Does Sequestration Matter?

Does the proposed federal sequestration on Friday, March 1, have any consequence for Belmont?  Indeed, it does.  Here’s what the Office of the Massachusetts Commissioner of Education has issued:

“March 1 is the current deadline for Congress to act to avoid the automatic spending cuts under sequestration, although few will be surprised if the federal budget debate extends into spring and summer.  If sequestration occurs, it has been suggested that federal K-12 education spending might be cut in the range of six percent.  It is too early to tell how that would translate into individual district allotments for individual programs.  Any cuts to education spending won’t have an impact until July 1 at the earliest.  We urge distr4icts to take a conservative approach in estimating federal grant revenues as you continue your work on Fiscal Year 2014 budgets.”
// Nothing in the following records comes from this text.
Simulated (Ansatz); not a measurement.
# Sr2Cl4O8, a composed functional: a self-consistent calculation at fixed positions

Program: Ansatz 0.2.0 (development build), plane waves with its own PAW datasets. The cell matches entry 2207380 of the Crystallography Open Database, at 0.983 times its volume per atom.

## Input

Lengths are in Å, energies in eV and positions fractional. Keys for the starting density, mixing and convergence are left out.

In our current budget submission we took what we thought was a conservative position and assumed that federal grants would be level-funded.  To cut an additional 6% or 7% from federal grants in a budget that already represents essentially a half-million-dollar cut in services is painful and difficult, especially for the various populations served by federal grants:  students of special needs, students on free or reduced lunch, students whose primary language is other than English, and—in truth—all students because all benefit from the federal lunch program and the array of district-wide services supported by the federal entitlement programs.

The political logjam in Washington has direct, local consequences.  Approximately $6 million of the school department’s budget comes from sources other than the general fund.  Most of those sources are the various “entitlement” grants.  A cut in real dollars of an additional $350,000 is certainly meaningful.